Re: [PATCH v2] s390/vfio-ap: fix memory leak in mdev remove callback

From: Christian Borntraeger
Date: Tue May 18 2021 - 13:01:54 EST




On 18.05.21 17:33, Halil Pasic wrote:
On Tue, 18 May 2021 15:59:36 +0200
Christian Borntraeger <borntraeger@xxxxxxxxxx> wrote:

On 18.05.21 15:42, Tony Krowiak wrote:


On 5/18/21 5:30 AM, Christian Borntraeger wrote:


On 17.05.21 21:10, Halil Pasic wrote:
On Mon, 17 May 2021 09:37:42 -0400
Tony Krowiak <akrowiak@xxxxxxxxxxxxx> wrote:

Because of this, I don't think the rest of your argument is valid.

Okay, so your concern is that between the point in time the
vcpu->kvm->arch.crypto.pqap_hook pointer is checked in
priv.c and the point in time the handle_pqap() function
in vfio_ap_ops.c is called, the memory allocated for the
matrix_mdev containing the struct kvm_s390_module_hook
may get freed, thus rendering the function pointer invalid.
While not impossible, that seems extremely unlikely to
happen. Can you articulate a scenario where that could
even occur?

Malicious userspace. We tend to do the pqap aqic just once
in the guest right after the queue is detected. I do agree
it ain't very likely to happen during normal operation. But why are
you asking?

Would it help, if the code in priv.c would read the hook once
and then only work on the copy? We could protect that with rcu
and do a synchronize rcu in vfio_ap_mdev_unset_kvm after
unsetting the pointer?

Unfortunately just "the hook" is ambiguous in this context. We
have kvm->arch.crypto.pqap_hook that is supposed to point to
a struct kvm_s390_module_hook member of struct ap_matrix_mdev
which is also called pqap_hook. And struct kvm_s390_module_hook
has function pointer member named "hook".

I was referring to the full struct.


I'll look into this.

I think it could work. in priv.c use rcu_readlock, save the
pointer, do the check and call, call rcu_read_unlock.
In vfio_ap use rcu_assign_pointer to set the pointer and
after setting it to zero call sychronize_rcu.

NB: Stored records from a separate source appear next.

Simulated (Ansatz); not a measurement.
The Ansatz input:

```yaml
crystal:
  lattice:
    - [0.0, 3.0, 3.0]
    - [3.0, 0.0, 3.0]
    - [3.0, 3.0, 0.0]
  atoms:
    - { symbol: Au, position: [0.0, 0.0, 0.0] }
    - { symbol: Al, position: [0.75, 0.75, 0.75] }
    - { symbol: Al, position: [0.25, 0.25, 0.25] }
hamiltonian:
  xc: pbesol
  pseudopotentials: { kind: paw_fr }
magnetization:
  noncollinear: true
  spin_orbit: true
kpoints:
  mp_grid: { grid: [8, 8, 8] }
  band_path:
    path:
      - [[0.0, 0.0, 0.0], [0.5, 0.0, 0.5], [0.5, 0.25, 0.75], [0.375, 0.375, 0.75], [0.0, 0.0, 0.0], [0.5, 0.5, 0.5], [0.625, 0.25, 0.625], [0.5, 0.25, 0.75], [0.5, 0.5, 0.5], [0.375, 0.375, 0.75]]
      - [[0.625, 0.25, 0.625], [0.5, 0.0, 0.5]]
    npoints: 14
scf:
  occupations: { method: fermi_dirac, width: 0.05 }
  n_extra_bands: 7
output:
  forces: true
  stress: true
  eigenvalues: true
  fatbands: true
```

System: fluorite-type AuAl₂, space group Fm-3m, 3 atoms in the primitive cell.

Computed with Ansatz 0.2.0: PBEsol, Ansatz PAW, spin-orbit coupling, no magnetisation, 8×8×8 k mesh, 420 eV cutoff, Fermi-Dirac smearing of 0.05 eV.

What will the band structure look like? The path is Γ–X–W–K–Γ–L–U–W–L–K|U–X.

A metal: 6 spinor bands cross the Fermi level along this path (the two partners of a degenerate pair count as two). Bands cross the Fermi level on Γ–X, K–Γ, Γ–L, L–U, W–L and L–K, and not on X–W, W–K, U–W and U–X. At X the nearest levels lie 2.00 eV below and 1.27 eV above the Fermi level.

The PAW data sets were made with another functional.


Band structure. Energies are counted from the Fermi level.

In my opinion, we should make the accesses to the
kvm->arch.crypto.pqap_hook pointer properly synchronized. I'm
not sure if that is what you are proposing. How do we usually
do synchronisation on the stuff that lives in kvm->arch?


RCU is a method of synchronization. We make sure that structure
pqap_hook is still valid as long as we are inside the rcu read
lock. So the idea is: clear pointer, wait until all old readers
have finished and the proceed with getting rid of the structure.